The Catholic bishop in Peoria, Illinois has ordered priests there to read an anti-Obama letter from their pulpits. His required reading is factually challenged, Huffington Post notes.
By comparison, the heavy-handed political homily by Arkansas’s Catholic bishop Anthony Taylor, though also deficient factually, seems pretty mild.
Catholic clergy involvement in this year’s election has become so abundant that you wonder if it’s been directed from higher up. Among the episodes are Huckabee-style threats of hellfire for those who don’t follow the bishop’s instructions:
Last week, Bishop David Laurin Ricken informed the 300,000-plus members of the Diocese of Green Bay, Wis., that voting for candidates whose positions contradict any so-called “non-negotiables” of Catholic teaching “could put [one’s] soul in jeopardy,” HuffPost blogger John Becker notes in his piece.
Those “non-negotiables” include abortion, euthanasia, embryonic stem cell research, human cloning and gay marriage, according to a letter Ricken wrote and posted on the diocesan website. The letter was reportedly also emailed to the offices of every parish.

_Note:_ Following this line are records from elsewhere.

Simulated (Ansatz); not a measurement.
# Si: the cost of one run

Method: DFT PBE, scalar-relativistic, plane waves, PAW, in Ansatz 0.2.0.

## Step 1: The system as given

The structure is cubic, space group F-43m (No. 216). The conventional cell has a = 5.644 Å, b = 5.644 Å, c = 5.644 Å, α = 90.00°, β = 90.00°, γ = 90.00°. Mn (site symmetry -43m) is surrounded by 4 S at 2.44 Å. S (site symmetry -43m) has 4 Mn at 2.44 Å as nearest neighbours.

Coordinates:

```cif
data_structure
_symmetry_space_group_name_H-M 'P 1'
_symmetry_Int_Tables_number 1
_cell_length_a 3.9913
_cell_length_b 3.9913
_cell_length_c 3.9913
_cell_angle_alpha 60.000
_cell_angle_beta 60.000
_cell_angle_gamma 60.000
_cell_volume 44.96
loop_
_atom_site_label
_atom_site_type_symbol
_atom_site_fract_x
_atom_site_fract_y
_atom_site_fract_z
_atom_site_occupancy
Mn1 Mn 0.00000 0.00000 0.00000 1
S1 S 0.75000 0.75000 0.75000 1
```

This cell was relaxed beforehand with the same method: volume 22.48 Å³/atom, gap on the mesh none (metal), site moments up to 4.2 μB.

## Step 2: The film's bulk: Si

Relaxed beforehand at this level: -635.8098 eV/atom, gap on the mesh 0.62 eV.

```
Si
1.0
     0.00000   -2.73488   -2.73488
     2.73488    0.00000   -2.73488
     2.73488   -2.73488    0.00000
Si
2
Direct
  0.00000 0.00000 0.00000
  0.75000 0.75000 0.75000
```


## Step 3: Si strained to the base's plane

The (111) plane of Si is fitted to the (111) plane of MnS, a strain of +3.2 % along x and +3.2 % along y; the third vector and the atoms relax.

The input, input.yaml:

“Ricken has forgotten that we live in a republic, not a theocracy, as separation of church and state is clearly established by constitutional law,” wrote the Green Bay Press Gazette’s John Reiman in response to Ricken’s letter. “Simply put, it is ethically wrong for the bishop to connect one’s salvation through participating in the civic act of voting, ostensibly, against church doctrine.”
An old cartoon by Tom Toles seems appropriate to discussion of “non-negotiables.” Don’t they also include a definition of marriage, not only between man and woman, but for life?